Longest odd cycles in non-bipartite $C_{2k+1}$-free graphs

TL;DR

This paper extends classical results on odd cycles in $C_{2k+1}$-free graphs by replacing minimum degree conditions with edge count conditions, establishing bounds on the length of the longest odd cycle based on edge density.

Contribution

It introduces a new edge-based condition for the absence of long odd cycles in $C_{2k+1}$-free graphs, generalizing and strengthening previous degree-based results.

Findings

If $e(G)$ exceeds a specific quadratic bound, then $G$ contains no odd cycle longer than $r$.

The bounds are shown to be tight through constructions.

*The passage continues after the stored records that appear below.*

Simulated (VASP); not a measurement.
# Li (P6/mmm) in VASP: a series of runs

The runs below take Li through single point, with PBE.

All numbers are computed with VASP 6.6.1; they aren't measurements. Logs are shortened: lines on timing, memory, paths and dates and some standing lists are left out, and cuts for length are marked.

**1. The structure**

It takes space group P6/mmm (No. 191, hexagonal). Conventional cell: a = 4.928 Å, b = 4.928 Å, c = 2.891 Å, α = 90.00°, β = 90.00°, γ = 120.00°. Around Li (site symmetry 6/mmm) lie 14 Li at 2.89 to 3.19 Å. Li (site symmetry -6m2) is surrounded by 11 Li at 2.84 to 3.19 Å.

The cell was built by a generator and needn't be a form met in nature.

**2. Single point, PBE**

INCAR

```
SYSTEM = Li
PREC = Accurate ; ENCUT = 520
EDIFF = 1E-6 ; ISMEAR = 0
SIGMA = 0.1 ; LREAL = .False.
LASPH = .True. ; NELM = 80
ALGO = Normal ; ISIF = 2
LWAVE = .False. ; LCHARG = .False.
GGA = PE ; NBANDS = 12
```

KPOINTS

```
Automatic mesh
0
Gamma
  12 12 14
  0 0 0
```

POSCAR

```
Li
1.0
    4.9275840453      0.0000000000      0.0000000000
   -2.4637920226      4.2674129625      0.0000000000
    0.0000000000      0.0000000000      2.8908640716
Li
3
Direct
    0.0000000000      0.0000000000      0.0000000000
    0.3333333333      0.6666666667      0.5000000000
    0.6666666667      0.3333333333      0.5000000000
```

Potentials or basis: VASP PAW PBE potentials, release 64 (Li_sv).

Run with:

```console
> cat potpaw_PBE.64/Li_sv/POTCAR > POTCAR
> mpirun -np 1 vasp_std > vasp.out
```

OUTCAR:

The results unify and extend prior theorems by multiple researchers.

Abstract

In strengthening a result of Andr\'asfai, Erd\H{o}s and S\'os in 1974, H\"{a}ggkvist proved that if $G$ is an $n$-vertex $C_{2k+1}$-free graph with minimum degree $\delta(G)>\frac{2n}{2k+3}$ and $n>\binom{k+2}{2}(2k+3)(3k+2)$, then $G$ contains no odd cycle of length greater than $\frac{k+1}{2}$. This result has many applications.In this paper, we consider a similar problem by replacing minimum degree condition with edge number condition. We prove that for integers $n,k,r$ with $k\geq 2,3\leq r\leq 2k$ and $n \geq 2\left(r+2\right)\left(r+1\right)\left(r+2k\right)$, if $G$ is an $n$-vertex $C_{2k+1}$-free graph with $e(G) \geq \left\lfloor\frac{(n-r+1)^2}{4}\right\rfloor+\binom{r}{2}$, then $G$ contains no odd cycle of length greater than $r$. The construction shows that the result is best possible. This extends a result of Brandt [Discrete Applied Mathematics 79 (1997)], and a result of Bollob\'as and Thomason [Journal of Combinatorial Theory, Series B. 77 (1999)], and a result of Caccetta and Jia [Graphs Combin. 18 (2002)] and independently proving by Lin, Ning and Wu [Combin. Probab. Comput. 30 (2021)]. Recently, Ren, Wang, Yang, and the second author [SIAM J. Discrete Math. 38 (2024)] show that for $3\leq r\leq 2k$ and $n\geq 318(r-2)^2k$, every $n$-vertex $C_{2k+1}$-free graph with $e(G) \geq \left\lfloor\frac{(n-r+1)^2}{4}\right\rfloor+\binom{r}{2}$ can be made bipartite by deleting at most $r-2$ vertices or deleting at most $\binom{\lfloor\frac{r}{2}\rfloor}{2}+\binom{\lceil\frac{r}{2}\rceil}{2}$ edges. As an application, we derive this result and provide a simple proof.